A new Asian diplomatic row broke out yesterday after China unveiled a memorial to a Korean national hero who assassinated a Japanese official a century ago — with Tokyo condemning him as a “terrorist.”
China fired back by hailing the man, Ahn Jung-geun, as “a famous anti-Japanese high-minded person.”
In 1909, Ahn shot and killed Hirobumi Ito, Japan’s first prime minister and its top official in Japanese-occupied Korea, at the railway station in the northeastern Chinese city of Harbin.
Ahn was hanged by Japanese forces the following year, when Korea formally became a Japanese colony, heralding a brutal occupation that lasted until the end of World War II in 1945.
A joint Chinese-South Korean memorial hall in Ahn’s honor was unveiled at the train station on Sunday.
Japanese Chief Cabinet Secretary Yoshihide Suga said yesterday that Tokyo had told Beijing and Seoul it considered the monument “extremely regrettable.”
“We recognize Ahn Jung-geun as a terrorist who was sentenced to death for killing our country’s first prime minister,” Suga said.
“I cannot help saying that it is not contributing to building peace and cooperative relations in this region that South Korea and China took the joint cross-border move based on unilateral evaluation on a matter that happened in the previous century,” he added.
In response, Chinese Ministry of Foreign Affairs spokesman Hong Lei (洪磊) defended the memorial as “completely reasonable and justified.”
He described Ahn as “a famous anti-Japanese high-minded person” who “is also respected by the Chinese people.”

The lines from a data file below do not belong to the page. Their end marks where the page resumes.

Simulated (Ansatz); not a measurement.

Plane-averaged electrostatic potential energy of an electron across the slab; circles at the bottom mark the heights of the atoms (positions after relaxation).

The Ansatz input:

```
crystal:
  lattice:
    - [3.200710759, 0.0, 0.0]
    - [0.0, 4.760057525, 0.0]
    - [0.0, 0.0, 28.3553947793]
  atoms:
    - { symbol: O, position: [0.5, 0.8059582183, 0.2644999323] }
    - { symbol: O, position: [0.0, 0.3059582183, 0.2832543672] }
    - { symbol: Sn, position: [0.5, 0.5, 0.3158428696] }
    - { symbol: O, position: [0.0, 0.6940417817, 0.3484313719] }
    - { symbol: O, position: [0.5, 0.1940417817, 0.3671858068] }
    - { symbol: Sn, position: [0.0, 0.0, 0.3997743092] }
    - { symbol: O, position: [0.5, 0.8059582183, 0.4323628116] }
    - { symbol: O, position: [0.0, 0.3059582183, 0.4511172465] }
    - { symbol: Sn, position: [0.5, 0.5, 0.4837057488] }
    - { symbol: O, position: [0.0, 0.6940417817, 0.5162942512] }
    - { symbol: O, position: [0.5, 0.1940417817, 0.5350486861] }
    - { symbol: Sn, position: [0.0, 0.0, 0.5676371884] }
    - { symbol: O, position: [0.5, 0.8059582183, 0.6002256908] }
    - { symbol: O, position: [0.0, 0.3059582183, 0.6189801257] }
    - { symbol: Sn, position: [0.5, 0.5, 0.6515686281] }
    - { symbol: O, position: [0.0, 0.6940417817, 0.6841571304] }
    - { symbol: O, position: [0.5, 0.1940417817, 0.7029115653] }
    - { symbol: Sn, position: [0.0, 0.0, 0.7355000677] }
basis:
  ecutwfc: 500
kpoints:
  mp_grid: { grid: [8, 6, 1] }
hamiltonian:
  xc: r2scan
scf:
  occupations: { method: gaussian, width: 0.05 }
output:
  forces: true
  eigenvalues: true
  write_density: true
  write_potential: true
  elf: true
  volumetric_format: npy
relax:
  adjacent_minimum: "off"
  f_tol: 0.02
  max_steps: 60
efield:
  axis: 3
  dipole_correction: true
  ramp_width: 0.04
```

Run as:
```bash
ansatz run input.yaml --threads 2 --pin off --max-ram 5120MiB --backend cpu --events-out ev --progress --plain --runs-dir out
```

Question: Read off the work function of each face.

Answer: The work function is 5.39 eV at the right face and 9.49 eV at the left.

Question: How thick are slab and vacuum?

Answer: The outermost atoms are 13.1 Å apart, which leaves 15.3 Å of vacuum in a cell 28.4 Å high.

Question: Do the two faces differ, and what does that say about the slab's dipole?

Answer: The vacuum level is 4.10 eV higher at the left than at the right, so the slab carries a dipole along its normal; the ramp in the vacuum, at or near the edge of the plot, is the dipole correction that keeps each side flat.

Political relations between China, Japan and South Korea — Asia’s first, second and fourth-largest economies respectively — are heavily colored by 20th-century history, when Tokyo’s imperial forces rampaged across the region.
Beijing and Tokyo are embroiled in a bitter row over disputed islands in the East China Sea, and tensions rose further last month when Japanese Prime Minister Shinzo Abe visited the Yasukuni Shrine that honors Japan’s war dead, including indicted war criminals.